Wednesday, October 16, 2019

On Equality, Protest & the Truth that will set us free

On Thursday, October 10 in Los Angeles an auditorium packed with LGBTQ community members in specific and supporters of equality in general gathered to hear nine of the Democratic candidates for President field questions about their hopes and dreams for our nation at a town hall entitled "Equality in America."

At exactly the same time in Minneapolis, an enthusiastic crowd gathered to hear Donald Trump make his case for "Making America Great Again" by continuing the policies he has advanced during his three years in office.

The contrast could not have been more stark. The differences could not have been more distinct. And the divide could not have been deeper.

The Los Angeles crowd heard a diverse field of competitors for the presidential nomination in their party address how they would work to both reverse the steps backwards during this administration and move to take steps forward toward the goal of full equality for LBGTQ Americans. Representing different generations, cultural and geographic contexts, ethnicities, genders and orientations they offered a hopeful, forward looking vision for a nation living out its aspirational ideal of a nation conceived in liberty and dedicated to the proposition that all people are created equal.

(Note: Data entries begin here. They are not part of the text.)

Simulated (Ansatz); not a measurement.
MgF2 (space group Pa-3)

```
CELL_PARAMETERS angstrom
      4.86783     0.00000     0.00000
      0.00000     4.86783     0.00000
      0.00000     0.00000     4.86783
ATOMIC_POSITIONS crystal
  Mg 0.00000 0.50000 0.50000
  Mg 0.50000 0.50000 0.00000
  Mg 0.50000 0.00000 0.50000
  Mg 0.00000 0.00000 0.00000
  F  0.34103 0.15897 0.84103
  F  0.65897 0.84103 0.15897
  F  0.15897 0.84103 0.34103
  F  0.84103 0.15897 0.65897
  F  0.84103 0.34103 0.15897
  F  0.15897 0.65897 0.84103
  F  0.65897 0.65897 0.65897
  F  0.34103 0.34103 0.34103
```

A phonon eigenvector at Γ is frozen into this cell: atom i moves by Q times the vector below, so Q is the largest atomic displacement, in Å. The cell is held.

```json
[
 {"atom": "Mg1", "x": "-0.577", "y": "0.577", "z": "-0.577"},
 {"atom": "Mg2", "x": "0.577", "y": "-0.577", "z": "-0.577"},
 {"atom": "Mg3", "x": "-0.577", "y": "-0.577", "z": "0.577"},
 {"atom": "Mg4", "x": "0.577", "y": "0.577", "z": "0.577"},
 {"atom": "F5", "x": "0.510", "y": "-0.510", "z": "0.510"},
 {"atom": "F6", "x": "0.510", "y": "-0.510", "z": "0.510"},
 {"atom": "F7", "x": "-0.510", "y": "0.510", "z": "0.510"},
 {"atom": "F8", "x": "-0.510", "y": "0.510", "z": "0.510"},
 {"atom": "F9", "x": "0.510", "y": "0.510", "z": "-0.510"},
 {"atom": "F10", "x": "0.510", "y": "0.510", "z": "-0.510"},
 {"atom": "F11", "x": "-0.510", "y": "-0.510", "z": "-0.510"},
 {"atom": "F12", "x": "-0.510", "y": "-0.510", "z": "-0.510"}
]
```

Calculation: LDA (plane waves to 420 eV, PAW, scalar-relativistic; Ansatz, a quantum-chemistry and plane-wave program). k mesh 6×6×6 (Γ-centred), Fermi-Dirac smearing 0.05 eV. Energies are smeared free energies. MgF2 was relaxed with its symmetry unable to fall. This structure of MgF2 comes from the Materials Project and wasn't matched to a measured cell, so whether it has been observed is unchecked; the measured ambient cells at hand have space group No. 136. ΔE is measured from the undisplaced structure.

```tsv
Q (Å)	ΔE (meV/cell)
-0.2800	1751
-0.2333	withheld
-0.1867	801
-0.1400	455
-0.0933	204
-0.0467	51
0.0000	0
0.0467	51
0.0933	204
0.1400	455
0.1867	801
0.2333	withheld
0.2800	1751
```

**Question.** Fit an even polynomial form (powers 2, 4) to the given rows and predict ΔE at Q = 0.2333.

The Minneapolis crowd heard the President of the United States attack a sitting member of Congress, a former Vice-President of the United States, the Speaker of the House, refugees in general and Somali refugees in particular. In a rally described by the Washington Post as "Stunning in ugliness and tone" he offered conspiracy theories, obscenities and character assassination directed at his opponents and a vision for a nation continuing on the path he has chartered during his administration ... a path notable for its chaos and corruption at home and abandonment of historic allies while embracing dictators and oligarchs abroad.

I was honored to be in the audience here in Los Angeles for the Equality Town Hall ... sitting amongst a great cloud of witnesses in the balcony above the candidates and questioners. There were a number of moments that stuck out for me: Elizabeth Warren's brilliant response to the question about marriage and connecting our trade policy to advocacy for human rights, Pete Buttigieg so artfully navigating questions about his faith, and the universal support of all nine candidates for Equality Act.

But the most powerful ones were the moments when the carefully orchestrated agenda was disrupted by transgender rights protesters calling for an accounting for the ongoing murder of black trans women in the streets of our nation. In a statement after the event, HRC President Alphonso David apologized saying, "Black and Latin trans women should not have to protest to have a voice in spaces created for the LGBTQ community."

Their pain was palpable, their voices were strong and the justice they seek is irrefutable. None of us are free and safe and home until all of us are -- and the marginalization of black trans women as the story of the LGBTQ movement's past is told and as the future of the LGBTQ movement is shaped is undeniable.

Their courage in standing up and speaking out challenged all of us to continue to live into the aspirational vision of a nation where liberty and justice for all really means all.

And in that moment, they also provided the candidates and moderators the opportunity to offer a vision for what public civic discourse looks like when we amplify rather than vilify voices of protest; when we live into the best of who are are as a diverse nation still striving to become the nation we were conceived to be; when we are willing to listen to those whose experience is not ours in order to become partners in dismantling oppression.

The greatness of America lies in the power of protest to continue to challenge its leaders to live up to the promise of greatness we have yet to fully realize … and in the willingness of Americans to be transformed by the witness of the stories, the pain and the struggle of those with the courage to speak their truth in order to set us all free.

Because -- as the radical rabbi from Nazareth taught us in John 8:32 … "the truth will set you free."

And until all of us are free, none of us are free.